Nativity: Piero del la Francesca
A friend at the National Gallery tells me that Piero della Francesca’s Nativity is one of their most popular postcards – and not only at Christmas. One can see why. Partly and paradoxically it is because of the poor condition of the panel. The shepherds now look rather sketchy and the ass has all but disappeared. The result is a rather modern, unfinished look. It also lends it an ethereal, mystical dimension which accords well with the subject matter.
What is being depicted is a vision of St Bridget of Sweden popular in the later middle ages. Bridget dreamed of a Christ-child naked on the ground before his mother, shivering with cold and raising his arms towards her. It was a northern, Swedish image which Piero has transposed to his native Italy , indeed to an identifiable hilltop close to his home town of San Sepulcro . Bridget also saw a choir of angels, singing the praises of the Word made Flesh.

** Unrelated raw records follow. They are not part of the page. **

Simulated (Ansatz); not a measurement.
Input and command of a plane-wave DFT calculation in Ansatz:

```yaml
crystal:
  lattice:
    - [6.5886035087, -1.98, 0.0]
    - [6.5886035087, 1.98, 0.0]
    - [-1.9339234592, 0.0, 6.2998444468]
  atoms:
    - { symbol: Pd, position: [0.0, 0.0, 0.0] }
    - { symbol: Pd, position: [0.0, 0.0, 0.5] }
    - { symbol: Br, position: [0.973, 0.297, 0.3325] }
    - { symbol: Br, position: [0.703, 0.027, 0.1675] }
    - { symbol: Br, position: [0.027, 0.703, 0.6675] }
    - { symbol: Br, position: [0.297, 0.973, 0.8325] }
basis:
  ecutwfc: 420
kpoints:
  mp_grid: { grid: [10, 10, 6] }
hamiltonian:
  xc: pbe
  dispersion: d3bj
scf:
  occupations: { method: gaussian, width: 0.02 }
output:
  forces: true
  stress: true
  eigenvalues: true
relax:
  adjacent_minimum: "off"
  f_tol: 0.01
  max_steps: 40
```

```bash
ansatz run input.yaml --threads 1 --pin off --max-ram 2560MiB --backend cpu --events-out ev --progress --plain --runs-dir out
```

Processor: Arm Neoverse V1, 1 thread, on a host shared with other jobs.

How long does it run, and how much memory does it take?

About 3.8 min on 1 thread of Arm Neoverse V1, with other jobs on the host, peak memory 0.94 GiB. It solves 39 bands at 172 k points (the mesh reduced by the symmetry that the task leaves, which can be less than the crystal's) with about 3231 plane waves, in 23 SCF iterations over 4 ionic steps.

All the details of Bridget’s vision are here faithfully reproduced. On what is almost a stage set (the open-fronted stable with its precarious lean-to roof is scenically rustic) the naked child raises his arms to a young Virgin in a posture of prayer and adoration. Neither child nor Virgin are like anything that Piero had previously painted. Unlike his most famous Madonna in the Montefeltro altarpiece (now in the Brera) this Mary is no statuesque matron. She is tender, young, vulnerable, and the child figure makes no allusions to the classical past: it is ungainly, new-born and strangely tragic in its isolation and vulnerability.
Then there are the angels. No wings, no haloes, with modish hairstyles, straight from a Renaissance banquet or the singing loft of a local church.
Is it the dream-like quality of this arrangement of discrete elements, or is it the unfinished ‘modernity’ of its present state which gives the picture its current popularity? Or is it the faithful representation of Bridget’s original vision: of a God made vulnerable; of a second Adam laid on the earth from which he came; and of a Virgin without sin whose painless birth gives her ample cause to adore the one whom she has brought into the world?